Wage growth is slowing from 2019, a sign there continues to be some slack in the job market despite the lowest unemployment rate in half a century. Average hourly earnings in December grew 2.9% from the prior year, the slowest rate of growth since summer 2018.

"A healthy jobs number, but lackluster wage growth is not news workers want to hear," Robert Frick, corporate economist at Navy Federal Credit Union, said in a note. "Given the labor market is tightening, that wages only grew at a 2.9% rate in the last year is another argument that something has fundamentally changed in the economy."

Added Andrew Chamberlain, chief economist at Glassdoor: "Today's report was a microcosm of the whole decade of the 2010s. Middle-of-the road job gains and disappointing pay growth has been the story for a long time."

Relying on consumers

Goods-producing sectors had a subdued month, capping off a year in which they were whipsawed by trade war concerns. Manufacturing fell by a modest 12,000 jobs in December, but eked out a gain of 46,000 jobs over the year.

"It's not a manufacturing recession as much as a manufacturing slowdown," said Julia Pollak, labor economist at ZipRecruiter. 

However, since manufacturers account for a shrinking share of the broader job market and only some 12% of U.S. economic activity, trouble in that sector wouldn't have an outsize effect on overall job-creation, she added.

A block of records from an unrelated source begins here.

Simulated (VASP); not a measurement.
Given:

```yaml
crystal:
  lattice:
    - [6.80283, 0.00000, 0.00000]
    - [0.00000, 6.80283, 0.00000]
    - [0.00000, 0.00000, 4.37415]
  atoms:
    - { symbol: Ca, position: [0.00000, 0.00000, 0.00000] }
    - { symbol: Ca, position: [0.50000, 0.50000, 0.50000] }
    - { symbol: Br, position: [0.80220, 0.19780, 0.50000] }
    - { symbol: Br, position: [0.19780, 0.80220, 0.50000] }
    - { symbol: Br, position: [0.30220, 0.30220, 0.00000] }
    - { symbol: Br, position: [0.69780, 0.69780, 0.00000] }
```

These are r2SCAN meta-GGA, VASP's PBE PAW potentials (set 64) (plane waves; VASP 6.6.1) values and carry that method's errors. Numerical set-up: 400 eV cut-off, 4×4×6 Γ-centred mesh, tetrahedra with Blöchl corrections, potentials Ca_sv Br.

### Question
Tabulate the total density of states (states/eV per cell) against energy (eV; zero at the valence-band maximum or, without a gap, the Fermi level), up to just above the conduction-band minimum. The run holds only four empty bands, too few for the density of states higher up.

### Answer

Instead, consumer spending has kept the economy expanding steadily. Professional and business services and the leisure sector drove much of the past year's job gains, each contributing about 390,000 new jobs. Meanwhile, as shopping keeps moving online, job growth in transportation and warehousing has been double the job losses in the retail sector, according to ZipRecruiter data.

"Consumer spending has remained strong, largely because household balance sheets are looking very good," Pollak said. "These steady engines of economic growth just kept on chugging."